During Colombia’s April-June 2021 Paro Nacional protests, human rights advocates documented 82 cases of protesters who suffered severe eye damage, often resulting from Colombian National Police agents’ misuse of “less-lethal” weapons, like improperly fired tear gas canisters.

Some of the victims have not only lost their eyes or their eyesight: they are now being hounded out of the country by constant death threats. An article by José David Escobar in today’s El Especatador profiles two young women who have had to leave Colombia, their families selling all of their belongings in order to buy the plane tickets out. At least two more victims, Escobar adds, are trying to get out of Colombia for the same reasons.

This is why my colleagues and I get so stridently angry every time we see Biden administration officials offer unalloyed praise for Colombia’s National Police force. This is a really troubled institution, and the U.S. posture toward it is disastrous.
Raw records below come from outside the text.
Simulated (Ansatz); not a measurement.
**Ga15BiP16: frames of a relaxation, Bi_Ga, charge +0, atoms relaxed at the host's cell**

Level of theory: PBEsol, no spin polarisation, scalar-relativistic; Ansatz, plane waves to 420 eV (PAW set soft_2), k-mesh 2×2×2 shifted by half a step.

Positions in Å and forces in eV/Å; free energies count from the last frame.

A few translated excerpts from Escobar’s article:

Sandra Pérez, mother of Sara Cárdenas, who was also attacked on May 5, 2021 by the Esmad [riot police squadron], says that they received messages and calls warning them that they were going to kill them or that “they were going to take out her daughter’s other eye”. Even, a week after leaving the country, her neighbors told her that the windows of their apartment had been broken.

”After receiving the attack, we denounced everything that happened that day. From then on we started receiving calls and messages from unknown people threatening us. …I had to hide my other daughter with a relative in another area of the city. We were very scared. Also, before they broke the windows of where we lived, they pointed a laser at the windows of the apartment three times.”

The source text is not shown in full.